In a sunny forecast, Poltrack said that broadcast was improving its standing with viewers, with advertisers and with distributors.

"Broadcast network television not only remains the dominant mass medium today, but that it has enhanced its mass medium status by amassing viewers through new distribution channels," he said to the 39th annual UBS Media and Communications Conference in New York.

He pointed to new research that shows that broadcast advertising is more effective than commercials on cable and predicted that broadcast would begin to gain share against cable.

In the short term, Poltrack predicted that broadcast network ad revenues would be up 7.3% in 2012.

While the state of the economy has created some concern among advertisers, fourth-quarter scatter prices remain above upfront levels.
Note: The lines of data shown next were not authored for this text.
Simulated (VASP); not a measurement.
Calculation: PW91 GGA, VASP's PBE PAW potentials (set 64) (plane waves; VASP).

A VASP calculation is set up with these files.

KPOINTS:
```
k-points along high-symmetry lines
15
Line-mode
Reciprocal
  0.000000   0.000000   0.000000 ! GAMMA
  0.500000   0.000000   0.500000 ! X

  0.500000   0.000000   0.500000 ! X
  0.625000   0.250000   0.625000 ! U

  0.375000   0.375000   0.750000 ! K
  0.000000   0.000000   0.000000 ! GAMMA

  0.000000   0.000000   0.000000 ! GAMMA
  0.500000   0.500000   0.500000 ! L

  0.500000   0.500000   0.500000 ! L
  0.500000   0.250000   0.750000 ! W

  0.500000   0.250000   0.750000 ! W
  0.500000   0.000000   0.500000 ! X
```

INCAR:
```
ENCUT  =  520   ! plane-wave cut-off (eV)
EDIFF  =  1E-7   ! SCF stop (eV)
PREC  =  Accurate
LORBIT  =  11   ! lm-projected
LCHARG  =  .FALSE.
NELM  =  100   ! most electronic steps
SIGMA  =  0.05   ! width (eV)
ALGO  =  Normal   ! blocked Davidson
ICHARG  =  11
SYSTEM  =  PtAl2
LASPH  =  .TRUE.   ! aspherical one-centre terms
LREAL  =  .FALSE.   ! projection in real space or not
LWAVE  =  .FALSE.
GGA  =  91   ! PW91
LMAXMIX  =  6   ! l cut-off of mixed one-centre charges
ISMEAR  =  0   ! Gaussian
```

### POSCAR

"The latest economic setbacks have resulted in the advertisers operating under a caution' flag during the fourth quarter of 2011," Poltrack said. "They are jockeying for position, conserving fuel, and fine-tuning their race strategies, but no one has dropped out of the race. As soon as the economic clouds clear and the green flag is given, they will begin competing at full throttle to capture a share of the increased consumer spending. The only question is when they will see that green flag."

So far this season, the commercial ratings used for buying and selling advertising are up for the broadcasters overall, with Fox (thanks to a seven-game World Series with high viewership and little DVR use) and CBS showing gains among both adults 25 to 54 and persons 18 to 49.

At the same time, the ratings of the top 10 cable networks in terms of ad revenue are down.

CBS and other broadcasters are also picking up viewers online. CBS has increased the commercial load on its full-episode power to 14 ads per hour.

"What that means is that a viewer streaming our program online is now worth substantially more to us than a person watching that program in playback mode and skipping many of the commercials," Poltrack said. "In fact, the value of the online viewer is now surpassing that of the live viewer as well."

He added that VOD is growing as a distribution medium for primetime network programming. "At CBS we have seen a 19% increase in VOD viewing of our primetime series this fall," he said.

Increased viewership is one reason why the cable networks' 52% share of ad dollars might be as high as it gets. In fact, the trend might reverse and start to come down, according to Poltrack.

"We have isolated 36 product categories each with over $20 million in spending between broadcast and cable and over 60% of that money is going to the cable networks,' he said. "Just getting these categories back to the all-category 48/52 split would add $344 million in broadcast network spending."

Poltrack said that single-source research from companies like TRA allow marketers to figure out the return on investment for each part of their ad campaigns.

"Recent work by TRA has specifically addressed the issue of the broadcast/cable mix of television campaigns," he said. "In this work, TRA found that campaigns with over 50% of their GRPs on the Broadcast channels delivered consistently higher ROIs than campaigns with over sixty percent of their GRPs in cable."

CBS is working with consumer package goods marketers who tend to buy cable because of its lower CPMs, to use single-source data from TRA and Nielsen's Catalina Solutions, to show that lower CPMs are less relevant compared to the superior ROI of broadcast network campaign.

"I believe that this new research capability will motivate advertisers to shift ad dollars back to broadcast primetime," Poltrack said.

Poltrack also pointed to new tools being made available to planners and buyers that allow them to put shows on a media plan based on actual product consumption rather than the more traditional age and sex based demographic.

"Volumetrics enables Nielsen Catalina Solutions to define television audiences for advertisers in terms of actual product purchase behavior as opposed to surrogate demographic measures," Poltrack said. "The application of this form of audience evaluation often substantially changes the relative ranking of programs."